This week I have been a little bit stressed. We are moving toward closing and the townhouse is going through a series of inspections: termites, appraisals, home inspections, radon, etc. Ugh. Some things are going well and some things need to be addressed and fixed.
I have to admit, I am overwhelmed by it all. When I am in the woes of a mini-depression, I watch the Discovery Health Channel and watch the stories of courageous people who are going through things I cannot imagine. Though that helped, last night I realized that I just had to pray the stress away.
But, I thought about all the problems going on right now. A neighbor of ours from Alexandria passed away this week. She did not have any children, but I know that her family is devastated by the sudden loss of this young and kind-hearted woman. A dear member of the family is struggling with a job loss at the worst time in the worst economy. Members of our ward family are devastated due to strained relations in their family. There are lots of real problems right now.

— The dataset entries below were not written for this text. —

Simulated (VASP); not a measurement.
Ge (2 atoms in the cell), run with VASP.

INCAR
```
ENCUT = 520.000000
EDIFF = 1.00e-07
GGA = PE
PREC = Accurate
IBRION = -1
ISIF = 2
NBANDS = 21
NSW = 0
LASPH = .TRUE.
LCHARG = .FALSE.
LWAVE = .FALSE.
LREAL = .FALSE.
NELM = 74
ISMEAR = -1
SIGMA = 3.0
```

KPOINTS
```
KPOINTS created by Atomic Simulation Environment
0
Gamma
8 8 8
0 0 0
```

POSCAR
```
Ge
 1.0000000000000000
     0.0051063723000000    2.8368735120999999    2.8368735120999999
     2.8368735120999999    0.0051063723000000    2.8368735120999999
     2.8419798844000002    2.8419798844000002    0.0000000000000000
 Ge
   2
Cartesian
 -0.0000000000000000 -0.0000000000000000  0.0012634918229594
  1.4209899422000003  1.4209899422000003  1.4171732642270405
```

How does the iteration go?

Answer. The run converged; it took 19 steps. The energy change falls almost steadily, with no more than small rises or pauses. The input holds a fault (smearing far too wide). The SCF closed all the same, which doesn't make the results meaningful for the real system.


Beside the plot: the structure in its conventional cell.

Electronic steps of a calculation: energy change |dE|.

As for my stress, it is so temporary. There is much to do but it will be done in three months. I wish I could just take a three month nap and wake up when it's all done, but I need to realize that it's just a bunch of little stuff in the broad scheme of life. So who was I to discuss my concerns with God. Didn't I know He was busy?
But I realized at about 4 am (ah, stress insomnia, how I've missed you. . .) that to think this way is to put limits on God's power and understanding. And that was just ridiculous.